Articles tagged nosql reporting

The views expressed in this blog are strictly personal, and do not necessarily represent the views of Evident Software.

By Bill Nigh

NoSQL DB logging and reporting are challenges, for reasons discussed in this post. I recently spoke with Evident Software veteran Don Jeffery (@drjmun on Twitter) about those challenges and how Evident ClearStone (ECS) addresses NoSQL DB logging and reporting.

Metrics Collection

ECS collection (using JMX and ODI, our RESTful API over HTTP) creates Neo4j graph nodes from harvested and derived data in the form of resource metrics, resources, relationships and events. A unique identifier is generated for each Neo4j graph node, regardless of type. This identifier can be used to retrieve information from Apache Cassandra 0.7, which we employ as a time-series database, thus supporting current and historical performance monitoring visualizations within customizable perspectives. This product design allows ECS to chart performance metrics and display events such as threshold violations. (A nice writeup of our use of Neo4j and Cassandra was done in a blog post by our CTO, Ivan Ho, and got good play on DZone).

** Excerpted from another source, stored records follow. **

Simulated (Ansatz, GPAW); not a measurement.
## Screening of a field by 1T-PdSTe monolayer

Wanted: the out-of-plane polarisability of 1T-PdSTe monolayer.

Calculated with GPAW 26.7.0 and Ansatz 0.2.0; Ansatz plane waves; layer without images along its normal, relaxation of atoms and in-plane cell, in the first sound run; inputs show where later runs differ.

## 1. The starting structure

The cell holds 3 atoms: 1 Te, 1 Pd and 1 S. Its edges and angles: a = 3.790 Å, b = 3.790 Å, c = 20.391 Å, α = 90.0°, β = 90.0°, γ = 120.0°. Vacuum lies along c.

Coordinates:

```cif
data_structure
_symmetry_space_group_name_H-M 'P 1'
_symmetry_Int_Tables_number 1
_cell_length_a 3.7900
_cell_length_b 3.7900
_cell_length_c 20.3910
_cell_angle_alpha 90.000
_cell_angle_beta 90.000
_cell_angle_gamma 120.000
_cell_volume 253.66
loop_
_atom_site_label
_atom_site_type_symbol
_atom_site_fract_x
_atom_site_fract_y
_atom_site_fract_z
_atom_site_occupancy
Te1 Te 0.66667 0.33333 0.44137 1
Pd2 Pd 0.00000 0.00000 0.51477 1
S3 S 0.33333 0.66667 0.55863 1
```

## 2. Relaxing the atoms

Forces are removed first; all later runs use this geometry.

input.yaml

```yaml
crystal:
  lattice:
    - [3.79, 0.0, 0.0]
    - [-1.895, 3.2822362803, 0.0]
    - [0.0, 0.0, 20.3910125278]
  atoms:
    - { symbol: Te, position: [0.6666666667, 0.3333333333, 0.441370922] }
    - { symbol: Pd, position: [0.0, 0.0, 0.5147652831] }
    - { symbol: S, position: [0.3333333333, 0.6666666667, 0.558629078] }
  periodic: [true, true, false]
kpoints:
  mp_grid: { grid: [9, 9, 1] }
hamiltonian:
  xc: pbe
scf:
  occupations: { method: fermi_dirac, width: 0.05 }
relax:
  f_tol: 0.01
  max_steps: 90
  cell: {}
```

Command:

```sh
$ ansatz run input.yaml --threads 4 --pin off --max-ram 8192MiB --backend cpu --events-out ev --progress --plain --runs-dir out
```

In ClearStone, a Neo4j node represents an instance of any entity we choose to track. The Neo4j node may have attributes that relate to, say, a host, such as an IP address, or data that somehow through heuristics lets us calculate how many processors may be on a piece of hardware. Other resources, possibly from other technologies, may also have information that helps us confirm that new host entity, create an instance of it, and populate it opportunistically as more information comes in. The incredibly free form nature of nodes stored in Neo4j makes this an easy capability to support.

Any time there are events associated with a resource, we keep a timeline of such events married to a snapshot of the associated resource(s) in the inventory at the time of the event occurrence.

Challenges

In the realm of NoSQL logging and reporting, consider the problems involved in monitoring a dynamic distributed environment with tools that are usually specific to a single technology. As Don put it, “what we need to understand is that the virtual and physical resources these products run on often overlap. At the very least there are server farms and networks that are shared”. NoSQL logging and reporting tools need to be able to identify patterns and relationships. They need an “elastic cross-technology solution that gets information on how [the technologies] impinge on one another in a common fabric”.

Another issue: in an environment where nodes are coming and going, a monitoring tool has to keep track of which nodes are current and which are not. As Don said “If we don’t get a report from a node, does that mean it’s just offline, or it has a problem? We also have to know at any given time in the history of our collection what nodes are available. Sampling a number of times helps you get a picture”. Sufficient samples over time can help ascertain whether a node’s state fluctuates a lot, with the caveat that maybe one can never be completely certain of even that. Maybe one rule could be that if a node is always ‘on’, and we get no reports on it for a [fill in the time frame], then we can conclude it has a problem; I think you see the challenge here.

Opportunities

Don understands the challenge and opportunity of NoSQL logging and reporting well; he says that “keeping the best snapshot” of a monitored resource is what we are striving to do with ECS, trying to “identify principal players” that a customer installation consists of, be they caches, nodes in a cluster, whatever they may be, in what is called our inventory. We can’t simply rely on current state, nor rely on history, but rather a combination of the two; “so that’s some of the stuff we’ve been looking at. If we can usefully compare what is in inventory now to what was there in the past, we’ll discover things we hadn’t even thought about, such as usage patterns and virtual and physical resources in that environment. I’m not sure we’ll be initially able to assess causality, but I think we can establish a footprint and allow the user to be able to explore and draw conclusions; I think we can give them the basis for that information.”

“It’s challenging to pinpoint cause and effect. For example, it’s difficult to determine that your publisher success rate is low because your CPU is maxed out; maybe your CPU is maxed out because you are attempting to do so much publishing that you’ve saturated that machine, leading to a low success rate; we can at least give them hints. We can also begin, with ECS 5.0, to give them projections, maybe presented graphically and in a number of visual perspectives; maybe an incident matrix.”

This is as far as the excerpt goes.